Upon transfer, the assuming covered carrier shall calculate a new premium rate
for the health benefit plan from the rate manual established for the class of
business into which the health benefit plan is transferred. In making such
calculation, the risk load applied to the health benefit plan shall be no higher
than the risk load applicable to such health benefit plan prior to the
assumption.
(e)
During the 15 month period provided in this subsection, the transfer of
individual or small employer health benefit plans from the assumed class of
business in accordance with this subsection may not be considered a violation of
the first sentence of Subsection 31A-30-106(2).
(5) An
assuming carrier may not apply eligibility requirements, including minimum
participation and contribution requirements, with respect to an assumed health
benefit plan, or with respect to any health benefit plan subsequently offered to
an individual or small employer covered by such an assumed health benefit plan,
that are more stringent than the requirements applicable to such health benefit
plan prior to the assumption.
(6)
The commissioner may approve a longer period of transition upon application of a
covered carrier. The application shall be made within 60 days after the date of
assumption of the class of business and shall clearly state the justification
for a longer transition period.
(7)
Nothing in this section or in the Act is intended to:
(a)
reduce or diminish any legal or contractual obligation or requirement, including
any obligation provided in Section 31A-14-213, of the ceding or assuming carrier related
to the transaction;
(b)
authorize a carrier that is not admitted to transact the business of insurance
in this state to offer or insure health benefit plans in this state; or
(c)
reduce or diminish the protections related to an assumption reinsurance
transaction provided in Section 31A-14-213 or otherwise provided by law.
R590-167-6.
Restrictions Relating to Premium Rates.
(1) A covered carrier shall develop a separate rate manual for each
class of business. Base premium rates and new business premium rates charged to
individuals and small employers by the covered carrier shall be computed solely
from the applicable rate manual developed pursuant to this subsection. To the
extent that a portion of the premium rates charged by a covered carrier is based
on the carrier's discretion, the manual shall specify the criteria and factors
considered by the carrier in exercising such discretion.

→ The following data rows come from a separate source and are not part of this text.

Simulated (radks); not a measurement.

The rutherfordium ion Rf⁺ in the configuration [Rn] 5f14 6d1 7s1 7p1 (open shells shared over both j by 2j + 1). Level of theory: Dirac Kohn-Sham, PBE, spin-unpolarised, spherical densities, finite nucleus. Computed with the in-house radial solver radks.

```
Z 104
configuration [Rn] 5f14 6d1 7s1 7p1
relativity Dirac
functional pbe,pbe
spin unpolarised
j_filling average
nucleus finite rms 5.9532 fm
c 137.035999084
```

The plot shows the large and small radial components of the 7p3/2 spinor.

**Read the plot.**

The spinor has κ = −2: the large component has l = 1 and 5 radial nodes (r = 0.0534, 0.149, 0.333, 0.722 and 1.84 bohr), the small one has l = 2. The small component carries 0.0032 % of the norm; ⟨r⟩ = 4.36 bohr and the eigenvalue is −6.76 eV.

(2)(a) A covered carrier may not modify the rating method,
as defined in Section R590-167-2, used in the rate manual for
a class of business until the change has been approved as provided in this
subsection. The commissioner may approve a change to a rating method if the commissioner
finds that the change is reasonable, actuarially appropriate, and consistent
with the purposes of the Act and this rule.
(b) A carrier may modify the rating method for a class of business only
after filing an actuarial certification. The filing shall clearly request approval for a change in rating method and
contain at least the following information:
(i) the reasons the change in rating method is being requested;
(ii) a complete description of each of the proposed modifications to the
rating method;
(iii) a description of how the change in rating method would affect the
premium rates currently charged to individuals and small employers in the class
of business, including an estimate from a qualified actuary of the number of
groups or individuals, and a description of the types of groups or individuals,
whose premium rates may change by more than 10% due to the proposed change in
rating method, not including general increases in premium rates applicable to
all individuals and small employers in a health benefit plan;
(iv) a certification from a qualified actuary that the new rating method
would be based on objective and credible data and would be actuarially sound and
appropriate; and
(v) a certification from a qualified actuary that the proposed change in
rating method would not produce premium rates for individuals and small
employers that would be in violation of Sections 31A-30-106 and 31A-30-106.5.
(3)
The rate manual developed pursuant to Subsections 31A-30-106(4)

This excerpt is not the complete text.